Tie Rack stock glut prompts fourth warning

TIE RACK, the high street retailer, issued its fourth profits warning in little more than a year yesterday when it said pre-exceptional losses for its full financial year would be around pounds 7.5m. Brokers had been expecting losses of pounds 4m.

However, the shares rose 15 per cent to 22.5p after Tie Rack said Nigel McGinley was returning as chief executive with immediate effect. Mr McGinley stepped down from the top job in October 1997 and has since been serving as a non-executive director.

His return follows a boardroom clear out which has seen the two joint managing directors leave last year. "I've got my chief executive back and I'm very pleased," said Roy Bishko, Tie Rack's chairman who founded the business in 1981.

Tie Rack blamed the latest warning on poor second-half sales and difficult trading conditions in its major markets. After merchandising problems last year the stores were left with an excess of unwanted stock, which had to be offloaded at lower margins.

However, the group was upbeat about prospects saying it had cleared its overstocked position and had net cash of pounds 11m.

With Tie Rack's market value only standing at pounds 15m there have been rumours that Mr Bishko might seek to take the business private. "I have no such plans," he said. "We are just concentrating on running the business. We've got a good young team here and Nigel coming back means he will help bring it all together. I am very excited."

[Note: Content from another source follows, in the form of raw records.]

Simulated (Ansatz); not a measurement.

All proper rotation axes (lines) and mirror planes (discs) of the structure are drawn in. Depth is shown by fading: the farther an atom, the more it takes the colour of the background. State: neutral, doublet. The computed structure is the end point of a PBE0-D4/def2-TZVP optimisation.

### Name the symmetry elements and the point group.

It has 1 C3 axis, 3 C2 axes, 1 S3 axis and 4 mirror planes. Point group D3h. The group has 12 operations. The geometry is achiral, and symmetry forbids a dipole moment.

Mr Bishko said he would be "taking some of the clutter" out of Tie Rack's stores, which were crammed with too much stock. It is also adding more woven ties to complement its existing printed ranges.

Management has been strengthened in key areas including buying, merchandising and marketing and the benefits of these changes will begin to be seen in the coming financial year, Mr Bishko said.

Tie Rack has been closing underperfoming stores. It now has 431 outlets worldwide, with 154 in the UK.